|Expanding Access to Science and Technology (UNU, 1994, 462 pages)|
|Session 3: New technologies and media for information retrieval and transfer|
|Information retrieval: Theory, experiment, and operational systems|
Experimenters and theorists in IR have been working for many years with alternatives to Boolean search statements. In particular, they have been using what might be described as "associative" methods, where the retrieved documents may not match exactly the search statement but may be allowed to match approximately. For example, the search statement may consist of a list of desirable characteristics, but the system may present as possibly useful items that lack some of the characteristics. Then the output of the system may be a ranked list, where the items at the top of the list are those that match best in some sense, but the list would include items that match less well.

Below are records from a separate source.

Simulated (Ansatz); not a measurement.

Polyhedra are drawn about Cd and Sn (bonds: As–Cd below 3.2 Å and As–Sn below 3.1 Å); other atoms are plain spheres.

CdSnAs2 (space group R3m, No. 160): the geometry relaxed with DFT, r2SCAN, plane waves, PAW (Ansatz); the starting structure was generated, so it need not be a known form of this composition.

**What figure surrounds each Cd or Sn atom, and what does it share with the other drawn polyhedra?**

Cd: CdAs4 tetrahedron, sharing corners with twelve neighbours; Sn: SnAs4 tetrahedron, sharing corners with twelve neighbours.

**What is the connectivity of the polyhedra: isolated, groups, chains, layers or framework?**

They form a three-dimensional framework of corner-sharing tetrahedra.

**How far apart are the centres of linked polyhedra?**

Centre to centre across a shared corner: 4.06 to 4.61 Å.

Until relatively recently, this work had had little impact on operational systems. Most such systems continued to use Boolean (or extended Boolean) search logic. However, some recent systems have adopted some associative retrieval ideas. For reasons that will become apparent, I believe that associative retrieval offers far better possibilities for systems that genuinely help end-users to resolve information problems or ASKs. Therefore I welcome this development and indeed see it as long overdue.
There is a wide range of possible approaches to the problem of providing associative retrieval. This section will give a very brief overview of some of the approaches, and the following section will look at one particular model in somewhat more detail.
The associative approach with the most substantial history of development is the vector space model of Salton and others . In this model, the documents and queries are seen as points in a vector space: retrieval involves finding the nearest document points to the query point. This model leads naturally to various associative-retrieval ideas, such as ranking, document clustering, relevance feedback, etc. It has been the basis of a number of experimental systems from the early 1960s on, and many different ideas have been incorporated at different times and subjected to experimental test. Mostly these tests have been along the lines described in section 4 above, with the system treated in input-output fashion.
A second approach is suggested by Zadeh's Fuzzy Set theory. There have been a few attempts to apply fuzzy set theory to information retrieval, though it has not received nearly as much attention as the vector-space model . (This reference describes the original fuzzy set theory. Much related work has occurred since in, for example, fuzzy logic or fuzzy decision-making. An example of an application in IR is: W.M. Sachs, "An Approach to Associative Retrieval through the Theory of Fuzzy Sets," Journal of the American Society for Information Science, 27: 8587.) The main attraction for the IR application is that it seems to present the possibility of combining associative ideas with Boolean logic, although there are actually some serious theoretical problems in that combination . There is a conspicuous lack of any attempt to evaluate fuzzy set theory-based systems.
A third approach is that based on statistical (probabilistic) models. Although statistical ideas have been around in IR for a very long time, most such work nowadays is based on a specific probabilistic approach, which attempts to assess the probability that a given item will be found relevant by the user. In this sense it belongs firmly with the evaluation tradition discussed in section 4 and with the ideas of relevance that emerged from that tradition, although it turns out to fit very naturally with more recent ideas of highly interactive systems. The probabilistic approach is discussed in more detail in the next section.
It is not strictly necessary to regard these three approaches as incompatible. It is possible to devise methods that make use of ideas based on more than one approach. However, they do suggest very different conceptions of the notion of degree of match between documents and queries.